[Bug] Unit tests not working for incremental models #10686

CraigWilson-ZOE · 2024-09-10T15:15:30Z

Is this a new bug in dbt-core?

I believe this is a new bug in dbt-core
I have searched the existing issues, and I could not find an existing issue for this bug

Current Behavior

When running a unit tests for an incremental model I am getting the following error:

14:41:49    Database Error in unit_test unit_test__int_barcode_scanned_events_incremental_mode (models/silver/intermediate/food_logging/tests.yml)
  Syntax error: Unexpected "." at [18:44]

Expected Behavior

The unit tests to pass

Steps To Reproduce

Environment is:

dbt 1.8.6
dbt bigquery 1.8.2
dbt-adapters 1.5.0
dbt-utils 1.3.0

incremental model configuration:

{{
    config(
        materialized='incremental',
        incremental_strategy='insert_overwrite',
        unique_key='event_id',
        partition_by={
            "field": "date_day",
            "data_type": "date"
        }
    )
}}

Unit test config:

unit_tests:
  - name: unit_test__int_barcode_scanned_events_incremental_mode
    description: Unit test for int_barcode_scanned_events in incremental mode
    model: int_barcode_scanned_events
    overrides:
      macros:
        is_incremental: true
    given:
        - input: ref('stg_insights_mixpanel_event')
          format: csv
          fixture: raw_mixpanel_events
        - input: this
          format: csv
          fixture: incremental_int_barcode_scanned_events
    expect:
        format: csv
        fixture: expected__int_barcode_scanned_events

Relevant log output

...
15:06:35  3 of 3 ERROR int_barcode_scanned_events::unit_test__int_barcode_scanned_events_incremental_mode  [ERROR in 1.31s]
...
15:06:58    Database Error in unit_test unit_test__int_barcode_scanned_events_incremental_mode (models/silver/intermediate/food_logging/tests.yml)
  Syntax error: Unexpected "." at [18:44]

Environment

- OS: macos 14.3.1
- Python: Python 3.12.2
- dbt: 1.8.6

Which database adapter are you using with dbt?

bigquery

Additional Context

The SQL that seems to be produced and is causing the error is the following:

/* {"app": "dbt", "dbt_version": "1.8.5", "profile_name": "default", "target_name": "development", "node_id": "unit_test.dbt_bq_elt.int_barcode_scanned_events.unit_test__int_barcode_scanned_events_incremental_mode"} */


      
        
            select distinct
                table_schema,
                table_name,
                
            case table_type
                when 'BASE TABLE' then 'table'
                when 'EXTERNAL TABLE' then 'external'
                when 'MATERIALIZED VIEW' then 'materializedview'
                else lower(table_type)
            end as `table_type`


            from `dbt-development-joinzoe`..INFORMATION_SCHEMA.TABLES
            where lower(table_name) like lower ('')
                and lower(table_name) not like lower ('')

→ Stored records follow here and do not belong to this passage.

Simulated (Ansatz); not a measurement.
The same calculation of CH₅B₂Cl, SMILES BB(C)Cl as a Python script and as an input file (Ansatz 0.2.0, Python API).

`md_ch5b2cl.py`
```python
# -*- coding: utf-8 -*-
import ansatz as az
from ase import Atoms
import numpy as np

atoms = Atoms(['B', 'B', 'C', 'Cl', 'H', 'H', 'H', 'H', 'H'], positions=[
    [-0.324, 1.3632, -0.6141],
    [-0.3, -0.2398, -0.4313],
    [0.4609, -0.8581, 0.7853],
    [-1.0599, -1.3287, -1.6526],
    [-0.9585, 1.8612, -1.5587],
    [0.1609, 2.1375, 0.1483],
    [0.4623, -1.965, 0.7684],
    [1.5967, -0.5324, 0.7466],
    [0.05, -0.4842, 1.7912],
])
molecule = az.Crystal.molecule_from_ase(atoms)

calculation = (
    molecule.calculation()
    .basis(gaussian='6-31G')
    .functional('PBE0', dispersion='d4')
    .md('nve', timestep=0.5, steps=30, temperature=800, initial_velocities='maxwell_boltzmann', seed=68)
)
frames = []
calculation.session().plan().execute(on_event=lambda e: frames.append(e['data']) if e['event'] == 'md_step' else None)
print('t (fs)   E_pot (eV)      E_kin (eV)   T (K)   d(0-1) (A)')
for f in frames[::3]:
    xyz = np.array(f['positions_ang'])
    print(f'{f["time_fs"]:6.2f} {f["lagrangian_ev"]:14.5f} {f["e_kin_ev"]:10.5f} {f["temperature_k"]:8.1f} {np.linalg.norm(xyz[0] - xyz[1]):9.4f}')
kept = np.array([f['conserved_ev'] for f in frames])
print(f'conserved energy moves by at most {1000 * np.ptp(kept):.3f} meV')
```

The text was updated successfully, but these errors were encountered:

dbeatty10 · 2024-09-11T13:49:16Z

Thanks for reporting this @CraigWilson-ZOE !

If you comment out the unit test completely, does it still give you that error?

The SQL that is creating that syntax error looks like it could be coming from bigquery__get_catalog or bigquery__get_catalog_relations. Did you happen to override either of those macros or any others? If so, which ones?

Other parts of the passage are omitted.